Progressive Professor: My Progressive Students Terrify Me

David Jones/PA Wire URN:21969286/AP
File Photo: David Jones/PA Wire URN:21969286/AP

A progressive professor says his students have become enamored of a simplistic social justice politics that makes every discussion personal and therefore a potential “threat” to their identity.

At the heart of the Vox article is the claim that something has changed on campus. In the past a student complaint about political bias would have been handled perfunctorily. The complaint would be acknowledged and then it would be ignored. But times are changing. With an increasing focus on social justice and identity politics, students now take every disagreement personally and professors feel pressure to avoid giving any offense, intended or not:

This new understanding of social justice politics resembles what University of Pennsylvania political science professor Adolph Reed Jr. calls a politics of personal testimony, in which the feelings of individuals are the primary or even exclusive means through which social issues are understood and discussed. Reed derides this sort of political approach as essentially being a non-politics, a discourse that “is focused much more on taxonomy than politics [which] emphasizes the names by which we should call some strains of inequality [ … ] over specifying the mechanisms that produce them or even the steps that can be taken to combat them.” Under such a conception, people become more concerned with signaling goodness, usually through semantics and empty gestures, than with actually working to effect change.

Herein lies the folly of oversimplified identity politics: while identity concerns obviously warrant analysis, focusing on them too exclusively draws our attention so far inward that none of our analyses can lead to action.  Rebecca Reilly Cooper, a political philosopher at the University of Warwick, worries about the effectiveness of a politics in which “particular experiences can never legitimately speak for any one other than ourselves, and personal narrative and testimony are elevated to such a degree that there can be no objective standpoint from which to examine their veracity.” Personal experience and feelings aren’t just a salient touchstone of contemporary identity politics; they are the entirety of these politics. In such an environment, it’s no wonder that students are so prone to elevate minor slights to protestable offenses.

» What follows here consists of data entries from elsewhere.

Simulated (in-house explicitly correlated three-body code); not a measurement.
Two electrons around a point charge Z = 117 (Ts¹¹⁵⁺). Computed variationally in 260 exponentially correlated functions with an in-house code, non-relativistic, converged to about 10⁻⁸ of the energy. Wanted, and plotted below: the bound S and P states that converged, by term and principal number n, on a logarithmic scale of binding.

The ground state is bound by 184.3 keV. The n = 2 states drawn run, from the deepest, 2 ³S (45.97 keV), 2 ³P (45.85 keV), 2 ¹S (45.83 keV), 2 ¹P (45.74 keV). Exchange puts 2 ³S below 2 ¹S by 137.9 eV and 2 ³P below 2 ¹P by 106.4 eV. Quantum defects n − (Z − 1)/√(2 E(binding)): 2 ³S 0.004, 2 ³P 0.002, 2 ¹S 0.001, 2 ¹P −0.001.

The author’s description of this new behavior on campus is in line with other recent pieces on the same topic. What’s new here is an attempt to offer a functional criticism of the behavior. Ultimately, the author seems stuck within the collective bubble which fostered this insular thinking in the first place.

Compare the number of web articles surrounding the supposed problematic aspects of the newest Avengers movie with those complaining about, say, the piecemeal dismantling of abortion rights. The former outnumber the latter considerably, and their rhetoric is typically much more impassioned and inflated. I’d discuss this in my classes — if I weren’t too scared to talk about abortion.

In other words, this isn’t bad because it infantilizes students and turns them into hypersensitive speech monitors who stifle real debate. It’s bad because it hampers them from winning other, more important progressive battles. The author returns to this idea in his conclusion, “This is terrifying. No one will ever accept that. And if that becomes a salient part of liberal politics, liberals are going to suffer tremendous electoral defeat.”

If “electoral defeat” for progressives is the worst outcome you can foresee from making emotive identity politics the core of education, perhaps you’ve missed the point.